Recently I was reading a book on Number Theory that intermixed the theorems and formulas with their history. That combination makes it more real, more compelling, I think. The state of our knowledge was driven from its history, so it is a richer learning experience to understand it in that context.

March 18, 2010 4:24 pm

Everything I’ve read on the topic indicates that there’s a lot of solid evidence showing that an “interactive” approach where students are forced to debate, teach, and work amongst themselves is a much more powerful teaching method than lectures. One recent talk I watched addressing this is this one by Harvard physics professor Eric Mazur.

Anecdotally, I totally agree. I learn OK from lectures if I ask a lot of questions, but working with other people also trying to learn the material is much more effective.

Whether your professor’s specific approach is the very best way of doing so or not seems probably secondary to the fact that at least he escaped from the lecture-and-Q&A paradigm.

March 18, 2010 6:31 pm

I very much enjoyed that talk – thanks for linking!

I especially liked the quantitative data he had.

March 19, 2010 2:26 am

Very interesting talk, thank you for the link. Do you know if somebody has looked into this idea specifically for mathematics or algorithms teaching?

March 18, 2010 4:31 pm

Fascinating Story! I did not think that was possible.

Just very recently I read the famous essay “Lockhart’s Lament” which is also very stimulating on the topic of math education (it is the first google result).

Personally, I think it is better to cover LESS material, but to teach more mathematical maturity. You can always learn what you need, but you need to build your math “muscles” first.
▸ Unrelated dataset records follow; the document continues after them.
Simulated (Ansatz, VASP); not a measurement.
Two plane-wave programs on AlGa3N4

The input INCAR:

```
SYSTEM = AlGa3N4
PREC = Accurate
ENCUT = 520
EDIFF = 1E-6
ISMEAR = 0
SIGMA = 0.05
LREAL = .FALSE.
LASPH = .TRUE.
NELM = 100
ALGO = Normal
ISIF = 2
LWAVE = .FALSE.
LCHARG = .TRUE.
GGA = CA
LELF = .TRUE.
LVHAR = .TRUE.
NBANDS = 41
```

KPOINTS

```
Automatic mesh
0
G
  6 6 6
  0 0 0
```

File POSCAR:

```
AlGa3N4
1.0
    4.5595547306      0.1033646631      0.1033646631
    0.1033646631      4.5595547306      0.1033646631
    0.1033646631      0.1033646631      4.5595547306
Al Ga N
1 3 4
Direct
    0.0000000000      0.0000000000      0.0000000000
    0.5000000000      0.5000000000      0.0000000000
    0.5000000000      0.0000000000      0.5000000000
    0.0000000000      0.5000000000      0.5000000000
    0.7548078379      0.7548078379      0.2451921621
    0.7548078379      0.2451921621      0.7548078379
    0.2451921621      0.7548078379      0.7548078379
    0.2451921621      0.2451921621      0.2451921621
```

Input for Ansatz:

Also, it seems like he was using the “Moore Method” which was populartized in Texas.

However, there might be some practical drawbacks against this type of thing. Perhaps it only works with small classes of very advanced students?

March 18, 2010 6:26 pm

Picard’s theorem needs the assumption that f is non-constant… =)

March 18, 2010 7:59 pm

Sorry, good point.

March 19, 2010 11:44 am

This is likely the most minor point ever made on this high-level blog but it seems to me that a more interesting way to phrase Picard’s theorem is to move the “non-constant” part into the conclusion: The range of an entire function is the whole plane, a single point, or the plane minus a single point.

March 18, 2010 6:44 pm

If you are teaching to “smart” people then Halmos gives this as an example in his auto-math-ography.

As I recall, it starts with him handing out a list of theorems that they needed to prove for Linear Algebra, and with him writing out the definition of the vector space. That was it.

They struggled. The first two weeks, they could barely muster the barest of proofs (“there is a zero”, etc.) He was guiding all the way (throwing in an occasional definition) but they had to do ALL the hard lifting themselves.

Tells you something (about Halmos and Chicago in those days.)

Anyway, in the complex analysis class, there’s a straightforward “philosophical” question that shows whether or not you understand the subject. Pity it’s never actually asked in any textbook.

A real function could’ve 16 derivatives but not the 17th whereas a complex function, if it has one, is infinitely differentiable.

Why?

6. March 18, 2010 7:06 pm

This sounds very similar to the Moore method. I’d be interested if you think there are some important differences between Ryan’s approach and a modified Moore method class.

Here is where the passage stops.